A typographical error in yesterday's editions incorrectly listed the scheduled opening date for the Metro subway Red Line extension between Van Ness Centre in Washington and Shady Grove Road in Rockville. That segment is scheduled to open in late 1983.

General Manager Richard S. Page proposed to Metro Board members yesterday a new construction schedule that would bring the 101-mile subway system to completion in 1989, nine months earlier than presently planned.

Page said he hoped the new schedule will be the basis in the coming months for local governments to negotiate a final contract that would guarantee the money for Metro's completion.

At the same time, Page Disclosed Metro's latest estimate of the total cost of the subway system, which he said has risen $450 million to $7.65 billion in the last 18 months.

The new schedule makes no changes in the first 60 miles of the system, 33 of which are now in operation. The Addison Road extension of the Blue Line from Stadium-Armory is scheduled late this year, to be followed a year later by the Red Line extension from Dupont Circle north to Van Ness Centre and in 1985 to Shady Grove Road north of Rockville. The 60 miles will be completed with the opening of the Huntington extension of the Blue Line from National Airport early in 1982.

Under the proposed new schedule for the remaining 40 miles:

The Potomac River crossing between the Pentagon and L'Enfant Plaza would be opened late in 1982, no change from the present schedule.

The Orange Line from Ballston to its final terminal in Vienna would open late in 1984, six months earlier than presently planned.

The Green Line from Gallery Place through Southwest Washington to Anacostia would open in the fall of 1985, as presently scheduled.

The Franconia/Springfield extension from Alexandria on the Yellow Line would open in mid-1986, a year later than presently scheduled.
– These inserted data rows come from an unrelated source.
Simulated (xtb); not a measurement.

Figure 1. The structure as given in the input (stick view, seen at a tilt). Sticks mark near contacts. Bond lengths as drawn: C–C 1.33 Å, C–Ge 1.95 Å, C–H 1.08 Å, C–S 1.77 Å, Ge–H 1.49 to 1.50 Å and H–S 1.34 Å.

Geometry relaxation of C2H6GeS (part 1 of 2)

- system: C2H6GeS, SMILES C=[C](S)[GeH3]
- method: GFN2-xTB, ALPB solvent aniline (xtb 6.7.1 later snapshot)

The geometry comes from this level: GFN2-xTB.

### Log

The Glenmont extension of the Red Line from Silver Spring would open in mid-1986, a few months earlier than scheduled.

The Green Line from Anacostia to Rosecroft Raceway would open in spring 1987, a few months later than scheduled now.

The Green-Yellow Line from Fort Totten to Greenbelt would open in mid-1988, about a year earlier than scheduled.

The last leg of the Green-Yellow Line, from Gallery Place to Fort Totten, would open in mid-1989, as scheduled.

Although that proposed schedule is subject to negotiation, Page said it was based exlusively on engineering judgments as to the best way to schedule the project.

He said that the federal Department of Transportation and the Office of Management and Budget have invited Metro to make such a presentation despite the fact that money needs in early years exceed present federal projections.

Page released the estimate and the proposed schedule at a meeting of Metro's Ad Hoc Committee on the Financial Plan, a steering group of board members who have negotiated many of the scheduling and construction compromises that have been necessary in recent months to keep the Metro program alive.

The first official estimate of what it would cost to build Metro came in 1968 and totaled $2.5 billion.Metro is now projected to cost three times that amount and take twice as long to complete as originally scheduled.

"I have a lot more confidence about this [new] program, Page said in an interview. However, he said, if inflation exceeds Metro's estimates and if projects are delayed because of a lack of federal appropriations or local political delays, Metro "will cost more" than $7.65 billion.

Page said the $1.7 billion Metro money bill recently signed by President Carter authorizes sufficient federal funds to meet the new estimate, but leaves little room for further growth. Local governments must put up $1 for every $4 that the federal government provides, so any increase in cost means an increase in local contributions as well.

The new estimate reflects a 12 percent inflation rate in calendar 1979, assumes 10 percent in 1980 and 8.1 percent for the remaining nine years. The previous estimate had assumed inflation at 6 percent annually.

The new cost estimate surprise no one; the rate of inflation has been no secret. There was more interest yesterday in the proposed new construction schedule.